Law professor Frank H. Buckley seems to want to be the next Dororthy Rabinowitz. That is, he wants to gain notoriety by clinging to old and unsafe street designs while, simultaneously, shoring up the Wall Street Journal’s reputation as a bastion of change-averse curmudgeons. Done and done.
Buckley wrote an op-ed in Friday’s Journal about the controversy on Alexandria, Virginia’s King Street — the bustling main street through charming Old Town Alexandria, densely packed with upscale bistros and boutiques — which he prefers to think of as a “main artery, State Highway 7,” neglecting all that makes King Street vibrant and unique. West of Old Town, the city wants to put in a short stretch of bike lane. The plan already makes huge compromises in the name of car supremacy, refusing to post No Standing signs and replacing the lanes with sharrows for short segments.

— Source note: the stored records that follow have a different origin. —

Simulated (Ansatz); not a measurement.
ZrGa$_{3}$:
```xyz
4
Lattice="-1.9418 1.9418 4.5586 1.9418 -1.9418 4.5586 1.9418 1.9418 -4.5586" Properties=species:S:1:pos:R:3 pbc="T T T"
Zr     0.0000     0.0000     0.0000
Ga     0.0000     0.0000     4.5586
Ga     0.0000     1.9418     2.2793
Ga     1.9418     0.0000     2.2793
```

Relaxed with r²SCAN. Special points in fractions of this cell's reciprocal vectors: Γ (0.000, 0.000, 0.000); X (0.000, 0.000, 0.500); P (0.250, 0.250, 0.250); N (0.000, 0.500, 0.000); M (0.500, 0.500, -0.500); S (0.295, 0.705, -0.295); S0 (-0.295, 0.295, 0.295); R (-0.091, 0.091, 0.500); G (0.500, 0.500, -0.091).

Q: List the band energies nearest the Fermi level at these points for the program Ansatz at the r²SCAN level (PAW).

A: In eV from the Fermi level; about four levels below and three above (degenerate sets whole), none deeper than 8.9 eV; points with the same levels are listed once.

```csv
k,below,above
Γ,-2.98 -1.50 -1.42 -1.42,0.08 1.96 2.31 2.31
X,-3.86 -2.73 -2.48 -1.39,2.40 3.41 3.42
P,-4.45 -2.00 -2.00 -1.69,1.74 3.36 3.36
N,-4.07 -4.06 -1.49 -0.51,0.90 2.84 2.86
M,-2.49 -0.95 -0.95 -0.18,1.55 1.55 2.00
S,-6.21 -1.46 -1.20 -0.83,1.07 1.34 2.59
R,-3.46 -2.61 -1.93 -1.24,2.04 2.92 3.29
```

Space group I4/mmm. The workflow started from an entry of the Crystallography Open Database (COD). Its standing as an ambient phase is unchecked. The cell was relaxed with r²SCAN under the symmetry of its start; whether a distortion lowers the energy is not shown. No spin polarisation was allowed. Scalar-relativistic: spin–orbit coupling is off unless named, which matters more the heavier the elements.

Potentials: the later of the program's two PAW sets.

But this timid step toward designing a safer street isn’t nearly timid enough for Buckley, who argues against the lanes — which will eliminate 37 parking spaces — with this ironclad logic:
As for the residents, we’re really attached to our parking spots. We like to tell our friends to drop by anytime. We don’t want to send our plumbers to park a few blocks over, on streets that are already congested. Not a problem, the city tells us. Just get a special parking permit from city hall for visitors. And what about the occasional party? What do we tell our guests? Ah, the city’s street coordinator said, channeling her inner Marie Antoinette, let them get valet parking.
“Let them die on streets designed exclusively for most dangerous and least efficient mode of transportation,” is Buckley’s far more compassionate credo, then.
So sorry your expensive, urban neighborhood — a classic of colonial design — was built with skinny streets and dense development, Mr. Buckley. Why didn’t the founders have the forethought to set aside enough space for everyone on your street to comfortably accommodate the cars of a dinner party’s worth of people, all at the same time, within blocks of one of the country’s best metro systems?
I don’t have to pick apart every ignorant statement Buckley makes in his story, because The Wash Cycle already did that, with great aplomb. (David Cranor, The Wash Cycle’s low-profile author, also mentions the cringe-worthy tactlessness of calling the loss of 37 parking spaces a battle in “the bike wars,” especially on Veterans Day weekend.)
Buckley isn’t the only writer complaining about the “war on cars” these days. Writing in the right-wing rag The Weekly Standard, Christopher Caldwell argues this week that cyclists are an unruly and antagonistic bunch of self-righteous road hogs. Caldwell even refers to cyclists as an “ever more powerful lobby,” a reckless and self-righteous group that has “tested the public’s willingness for compromise.” Buckley says the same: “When you see the bike activists in your neighborhood, be warned that they tend not to play nice.” They don’t cling to the potholed and uneven edge of the road! They sometimes ride next to each other! And they’ll yell at you if you almost kill them! (As Daniel Duane noted in the New York Times Saturday, that’s about all that will happen to you if you almost kill — or even if you do kill — a bicyclist.)
In his article, “Drivers Get Rolled,” Caldwell bemoans the fact that our transportation network has been “misbuilt” to encourage car dependency. “It should better accommodate bikers and walkers,” Caldwell laments. “But for now it can’t.”
“Unless you want to cover much more of the country in asphalt,” there’s just no room for bikes, Caldwell says in a fit of blind ignorance.
Here’s the thing: It’s because street space is limited that efficient modes like biking make so much sense.
That’s the problem with Caldwell and Buckley’s view of bike advocacy — they see it as a petty special interest of people who ride bikes. That’s not the point though. Those bike lanes on King Street aren’t so much for today’s bicyclists — they’re for the bicyclists of the future, the people who would bike if they felt comfortable doing it. And Buckley better hope there are more bicyclists in the future.
When there are too many cars for the roads in your town, the problem is that there are too many cars — not that there are too few roads. Eliminating the one sliver of roadway where people are riding bikes is not going to solve motorists’ problems. The people riding bikes are the ones who have found a way to get from point A to point B without creating traffic jams.
Cities aren’t going to indulge naysayers like Caldwell and Buckley forever. More and more cities realize that they need to move beyond the cars-only, 1950s-era approach to street design for their own survival. Alexandria is right to install bike lanes. It’s just too bad that they’re going too slow. If Buckley wants to foment NIMBY opposition to the city’s efforts to plan for its future, he’ll certainly have plenty of company. But if he’s lucky, Alexandria will ignore him and continue taking steps toward bike-friendly streets.